40. The lighting system as recited in claim 39 where said metallic tube member includes an internal surface at least partially coated with an electrically resistive composition, said electrically resistive composition being coupled to at least one anode electrical lead.

41. The lighting system as recited in claim 40 where said electrically resistive composition is formed of a carbon composition.

42. The lighting system as recited in claim 33 where said anode means includes a glass composition tube member fixedly secured to said disk members on opposing longitudinal ends thereof, said glass composition tube member having an electrically conductive coating layer formed on an external surface thereof.

43. The lighting system as recited in claim 42 where said glass composition tube member includes an internal surface at least partially coated with an electrically resistive composition, said electrically resistive coating being coupled to said electrically conductive coating on one end thereof.

44. The lighting system as recited in claim 21 where said cathode means includes a dielectric tubular member extending in a longitudinal direction defining a lateral sidewall, said lateral sidewall having a plurality of slots formed therethrough, said sidewall slots defining slot internal sidewalls.

45. The lighting system as recited in claim 44 where said slot internal sidewalls are coated with an electrically conductive metallic coating defining said metallic sidewalls.

46. The lighting system as recited in claim 45 where said metallic sidewall composition is formed of a mixture composition substantially composed of Calcium Carbonate and Strontium Carbonate.

47. The lighting system as recited in claim 45 where said metallic sidewall composition is formed substantially of Lantanum Hexa-Boride.

48. The lighting system as recited in claim 44 where said metallic sidewall predetermined distance and said gas predetermined pressure are maintained in accordance with the appropriate relation:

2.0<p×d<3.0

where:

p=predetermined gas composition pressure in mm Hg.

d=predetermined sidewall displacement distance in cm.

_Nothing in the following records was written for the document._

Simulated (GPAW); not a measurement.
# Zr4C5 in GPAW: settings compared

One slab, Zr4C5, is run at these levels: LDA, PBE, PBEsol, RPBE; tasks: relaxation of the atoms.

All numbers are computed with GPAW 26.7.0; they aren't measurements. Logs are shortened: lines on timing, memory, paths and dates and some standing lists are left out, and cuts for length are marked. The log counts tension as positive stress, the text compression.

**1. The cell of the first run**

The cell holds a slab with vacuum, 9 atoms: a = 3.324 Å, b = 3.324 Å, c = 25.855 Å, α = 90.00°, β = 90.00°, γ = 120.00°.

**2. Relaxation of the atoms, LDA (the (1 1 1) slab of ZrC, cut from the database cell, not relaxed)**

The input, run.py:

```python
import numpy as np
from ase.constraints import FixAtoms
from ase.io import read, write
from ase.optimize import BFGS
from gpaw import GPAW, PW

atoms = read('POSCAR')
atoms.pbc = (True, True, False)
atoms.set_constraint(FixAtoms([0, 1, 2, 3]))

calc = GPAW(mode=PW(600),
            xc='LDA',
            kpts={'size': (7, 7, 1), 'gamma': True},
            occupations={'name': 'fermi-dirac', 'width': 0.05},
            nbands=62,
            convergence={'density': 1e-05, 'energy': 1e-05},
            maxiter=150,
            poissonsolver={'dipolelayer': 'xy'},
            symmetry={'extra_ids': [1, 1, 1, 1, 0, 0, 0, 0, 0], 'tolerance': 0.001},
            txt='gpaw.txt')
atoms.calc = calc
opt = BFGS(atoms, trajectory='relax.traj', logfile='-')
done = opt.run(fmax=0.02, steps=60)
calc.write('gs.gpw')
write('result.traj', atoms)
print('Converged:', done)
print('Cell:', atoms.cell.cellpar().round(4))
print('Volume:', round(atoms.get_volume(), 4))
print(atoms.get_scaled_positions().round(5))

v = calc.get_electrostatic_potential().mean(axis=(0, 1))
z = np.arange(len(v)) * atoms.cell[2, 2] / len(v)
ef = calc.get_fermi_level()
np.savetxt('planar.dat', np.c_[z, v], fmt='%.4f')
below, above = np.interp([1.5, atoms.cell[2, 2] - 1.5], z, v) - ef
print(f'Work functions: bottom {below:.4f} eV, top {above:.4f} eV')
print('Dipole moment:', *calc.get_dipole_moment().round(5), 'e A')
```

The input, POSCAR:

49. The lighting system as recited in claim 45 where said anode means extends in said longitudinal direction substantially coincident with an axis line of said dielectric tubular member.

50. The lighting system as recited in claim 49 where said anode means includes an anode metallic tubular member having an internal through passage defining an anode internal surface.

51. The lighting system as recited in claim 50 where said anode means includes an electrical resistor connected in series between said metallic tubular member and an anode electrical lead.

52. The lighting system as recited in claim 51 where said electrical resistor includes an electrically resistive coating layer applied to said anode internal surface, said electrically resistive coating layer being coupled to said anode electrical lead.

53. A method of radiating energy in the visible bandwidth of the electromagnetic radiation spectrum including the steps of:

(a) providing at least one cathode member having openings formed therein defining at least a pair of metallic sidewalls displaced each from the other by a predetermined distance;

(b) coating said metallic sidewalls with a predetermined composition for reducing said metallic sidewall work function to less than approximately 3.0 electron volts;

(c) establishing an anode element in fixed displacement with respect to said cathode member;

(d) hermetically sealing said anode element and cathode member within a bulb member having a predetermined gaseous medium contained therein being maintained at a predetermined pressure, said bulb member having an internal surface coated with a fluorescent material;

(e) applying a potential between said anode and cathode members for (1) ionizing said gaseous medium and (2) ionizing metal atoms from said metallic sidewalls, said ionized metal atoms radiating in the ultraviolet bandwidth of the electromagnetic spectrum;

(f) applying said ultraviolet radiation to said fluorescent material; and,

(g) maintaining a relation between said metallic sidewall predetermined distance and said gas predetermined pressure approximately in accordance with:

2. 0<p×d<3.0

where:

p=predetermined gas composition pressure in mm Hg.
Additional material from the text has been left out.